A win for Israel
By Joseph C. Harsch
Washington
There is nothing like a decisive military victory to settle some (few) kinds of things.
Israel has won a decisive military victory. Apparently it is as quick and decisive as the one of 1956.
It has settled two matters.
It has proved conclusively that Israel is still a much more modern and efficient military power than the combined Arab states living around Israel.
It has demonstrated that the Soviet Union is not prepared to risk its “détente” with the United States for the sake of the cause of the Arabs against Israel.
Restraint ineffective
We know now that throughout the Mideast crisis Moscow and Washington were in constant communication and Washington had reason to believe that Moscow did not want the Arab-Israel issue to break out into open hostilities.
There is a third but more tentative conclusion to be drawn.
Neither Washington nor Moscow wanted hostilities.
Both did what they thought they could do to restrain the quarreling sides.
But what was done was not effective.
Moscow could not persuade Cairo to forgo the effort to make good its blockade of the Gulf of Aqaba.
Washington could not persuade Israel that the reopening of the gulf could be assured by any means other than Israel’s own armed forces.
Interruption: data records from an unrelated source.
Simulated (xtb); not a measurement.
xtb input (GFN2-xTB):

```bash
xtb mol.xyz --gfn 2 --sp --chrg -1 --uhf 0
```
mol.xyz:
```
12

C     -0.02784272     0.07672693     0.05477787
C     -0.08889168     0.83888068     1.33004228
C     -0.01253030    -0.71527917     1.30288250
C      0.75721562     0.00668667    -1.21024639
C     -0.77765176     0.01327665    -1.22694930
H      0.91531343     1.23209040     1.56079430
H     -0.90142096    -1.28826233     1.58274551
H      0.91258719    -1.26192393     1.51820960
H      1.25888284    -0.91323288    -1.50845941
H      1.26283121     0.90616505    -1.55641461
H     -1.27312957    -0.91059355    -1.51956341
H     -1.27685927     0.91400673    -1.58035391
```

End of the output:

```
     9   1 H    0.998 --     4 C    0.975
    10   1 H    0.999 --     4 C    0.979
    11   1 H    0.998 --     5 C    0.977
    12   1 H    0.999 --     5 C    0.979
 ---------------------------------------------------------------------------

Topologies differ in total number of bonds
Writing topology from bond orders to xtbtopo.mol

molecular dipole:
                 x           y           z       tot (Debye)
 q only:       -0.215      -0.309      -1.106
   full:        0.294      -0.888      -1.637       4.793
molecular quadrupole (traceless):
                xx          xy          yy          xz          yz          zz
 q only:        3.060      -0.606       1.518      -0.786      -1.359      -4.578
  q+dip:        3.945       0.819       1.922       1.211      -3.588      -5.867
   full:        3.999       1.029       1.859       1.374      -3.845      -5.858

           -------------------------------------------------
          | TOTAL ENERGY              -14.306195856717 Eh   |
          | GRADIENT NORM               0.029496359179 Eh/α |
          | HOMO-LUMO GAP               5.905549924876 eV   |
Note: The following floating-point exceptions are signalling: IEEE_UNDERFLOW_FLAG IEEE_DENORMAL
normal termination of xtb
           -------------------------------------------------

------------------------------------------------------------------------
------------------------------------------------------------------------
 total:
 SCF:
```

In each case there was a special reason for the failure.
Two miscalculations
Moscow is in no position to give orders to Egypt. It can encourage. It can advise. But it could not order. Besides, although Egypt is a client of Moscow in power politics, it is not a satellite. Egypt is anti-Communist by faith. It lives in a different culture from Moscow.
Washington can advise Israel. And Washington can exercise some influence on Israel. But it cannot order and require obedience where Israel’s sense of its own security is concerned.
There are, obviously, two miscalculations which led up to the crisis. Moscow must have underestimated President Nasser’s reach. Had he been satisfied to reoccupy Egyptian soil without the blockade he probably would have been sitting today upon a substantial prestige victory. The blockade was his undoing.
And if Washington had appraised correctly the temper of Israel it would have undertaken to break the blockade itself. In that case Arab resentment would be no worse than it is now, and the shooting would have been avoided.
But this victory, like all military victories, leaves new problems to be faced.
This is the third Arab-Israel war in less than 20 years. Must we accept the prospect of another Arab-Israel war every 10 years, indefinitely? Is there no peace between these now hostile people?
Meshing policies
The most helpful step would be a change in the Moscow-Washington relationship which would deprive any country in the area of the temptation of trying to play one superpower off against the other.
Both have now been through another affair which could have led into another confrontation between the United States and the Soviet Union. It need not have happened, had they been able to reconcile their Middle East policies.
It would be expecting the millennium to expect any such meshing of Moscow-Washington policies in the immediate future. But it is something to know that both were conscious of the importance of avoiding that confrontation and did keep in communication through the crisis.